On Götz Friedrich’s new Tristan and Isolde

Posted on 25th June 2019 Under Writing

On Götz Friedrich’s new Tristan and Isolde – Deutsches Oper Berlin

Johan Engels in Scenaria magazine, 1980

Act One: Just before arriving at Cornwall

This new production of Götz Friedrich of Tristan and Isolde is being awaited with tremendous excitement, not only because Friedrich is today considered one of the interpreters of Wagner, but also because he is to become the new Intendant of the Deutsches Oper from 1981. Götz Friedrich explains Tristan and Isolde as an “extreme climax in human relationships, on the terribly fine edge between life and death; where one can just as easily plunge into life as into death; accompanied by music that is so sad, so painful that it no longer hurts …” It is often questioned how performable this opera actually is and whether it should not only be performed musically. Friedrich, however, immediately points out Wagner’s inscription: “Tristan und Isolde, eine Handling in Drei Arten,” (AUFZÜGEN) despite the fact that it probably has the most static plot. The action (Handling) referred to here is more inwardly directed: the “action”, for instance, of sorrow and love’s ecstasy. Friedrich’s new Tristan relies heavily on the concept of light and dark, day and night, stark reality opposed to the “Utopian Dream.” Night and darkness blots out the harshness of reality, plays host to the “gloriously sublime.” In Act Three Tristan refers to:

          Daylight falsely bright and golden

          Its eye wakes my brain

          To fraud and delusion…

opposed to:

          The holy night

          Where forever

          Solely true

          Love and rapture awaits.

The sets for the new production have been designed by Gunther Schneider-Siemsen and the costumes by Inge Justin. Friedrich works very closely with his designers. The ideal result of the collaboration he says, would be a complete blend of their ideas, so that neither could remember whose idea was which. The designer is the visual Dramaturg; and the starting point for their search for the production concept is the simple question, where and when is the piece taking place?

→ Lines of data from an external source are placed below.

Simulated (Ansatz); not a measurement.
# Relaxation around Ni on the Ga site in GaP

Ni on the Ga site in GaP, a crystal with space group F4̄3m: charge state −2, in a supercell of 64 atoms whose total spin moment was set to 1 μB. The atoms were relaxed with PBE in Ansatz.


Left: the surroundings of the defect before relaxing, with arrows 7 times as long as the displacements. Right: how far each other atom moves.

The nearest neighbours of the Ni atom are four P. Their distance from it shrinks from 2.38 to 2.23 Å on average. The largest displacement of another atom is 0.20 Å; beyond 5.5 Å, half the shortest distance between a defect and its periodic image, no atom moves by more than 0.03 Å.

The problem arose whether to realise on stage, the “Utopian dream-world” which was created in the minds of Tristan and Isolde, or whether to approach it more concretely, and from which level the lovers would then be transported into another plane. The latter approach was taken and as a result in production, Friedrich succeeds in making the contrast between dream and reality so much more acute.

Act One is a simple multi-leveled ship deck, surrounded by ropes that tie up to a non-existent mast, against a dark and turbulent sky, beautifully created by means of projectors.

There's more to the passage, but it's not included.